Dynamiq – A simple implementation of a queue on top of Riak 2.0
github.com> You should account for this in your design by either managing your own de-dupe solution (such as using Memcache to hold the keys you've seen from a given queue, expiring with the visibility timeout on the queue) or design a system which self-defends against duplicate messages.
At that point, why not just use beanstalkd or redis? You're already centralizing part of your queue elsewhere, and the point of Riak is decentralization.
However, if you can tolerate duplicate messages, then this seems like a cool system. I didn't get from the README how it actually orders the jobs/messages though. I get it uses an index range scan, but on what values? Is it an ID, and how does the client generate these?
Hi, thanks for the feedback.
Before I respond, let me say that I'm one of the core developers of the system, and that I am a big fan of Redis, and conceptually of Beanstalkd (never used it, but I know someone who is a big fan of it).
The reason you wouldn't use Redis of Beanstalkd is because they are inherently singular systems - Things exist to make them behave in a distributed fashion (for Redis, anyways - not sure about Beanstalkd?), but they are not. You're not going to scale them past a single box / node (although I will admit, I am not up on my Beanstalkd news, so possibly they've made strides there?).

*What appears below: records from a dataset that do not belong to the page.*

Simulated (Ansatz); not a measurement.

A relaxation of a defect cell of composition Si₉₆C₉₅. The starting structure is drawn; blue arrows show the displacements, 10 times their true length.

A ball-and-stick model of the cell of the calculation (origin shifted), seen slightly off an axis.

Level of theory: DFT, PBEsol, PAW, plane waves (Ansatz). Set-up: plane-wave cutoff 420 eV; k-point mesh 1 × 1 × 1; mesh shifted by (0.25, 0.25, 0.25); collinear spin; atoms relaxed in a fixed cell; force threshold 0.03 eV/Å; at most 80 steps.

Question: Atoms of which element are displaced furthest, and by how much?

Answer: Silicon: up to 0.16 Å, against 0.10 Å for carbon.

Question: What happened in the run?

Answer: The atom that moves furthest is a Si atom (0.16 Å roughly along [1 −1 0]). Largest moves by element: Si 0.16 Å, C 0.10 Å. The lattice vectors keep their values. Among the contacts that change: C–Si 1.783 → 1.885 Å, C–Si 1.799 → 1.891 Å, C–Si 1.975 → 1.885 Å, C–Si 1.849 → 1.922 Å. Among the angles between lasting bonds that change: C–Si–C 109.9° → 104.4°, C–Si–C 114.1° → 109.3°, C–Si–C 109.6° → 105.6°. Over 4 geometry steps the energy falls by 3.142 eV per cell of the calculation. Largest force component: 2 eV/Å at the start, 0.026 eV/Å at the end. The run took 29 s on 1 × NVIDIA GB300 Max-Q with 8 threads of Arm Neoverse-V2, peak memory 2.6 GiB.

Dynamiq leverages the amazing work done by Basho to build a rock solid distributed data store. By providing a light layer of coordination and logic at the edge of the system, it allows you to treat Riak (in all of it's AP glory) as something like a queue (this dovetails into your question about order, below). Riak is distributed to the core, and Dynamiq uses that to it's advantage. Need more capacity? Add more nodes. It'll handle the rest.
On the subject of dupes, they are technically "rare" once the system is running at an even keel. Only when nodes enter / leave or when you alter the configuration of a queue will you be likely to see dupes. Otherwise, the only "dupes" you'd see would be when the timeout expires and "out for delivery" messages become naturally available again (but we do not consider those "dupes").
The system in no way shape or form guarantees, offers, or even implies order. You will likely get a very loose order so long as you are always keeping up with the rate of messages in, but thats it. Never assume order, and in general you should strive to build systems that are resilient in the face of a lack of order.
The range scan operates over an ID that Dynamiq itself assigns to the message, by generating a random int64 using the golang secure/crypto library. The client cannot specify the ID. However, and this is what we do internally, we assign the message an internal, application specific ID prior to publishing it to Dynamiq. So each message ultimately ends up with 2 IDs - 1 for Dynamiqs own use, which you use to ACK once you're done, and one application specific ID which may or may not mean anything to the consuming service.
Cool, thanks for the answers, and great work. I understand there's a trade off between distribution and strictness, seems like Dynamiq actively chooses distribution, which is actually a very cool choice to see a queue move into (most or all queues I know of tend to favor consistency).
To answer your questions on beanstalkd, the answer to scaling past a single node is sharding, much like a traditional SQL database (although no replication exists). There really is no HA option. Redis is similar, although it does support replication, so you do have more failover options.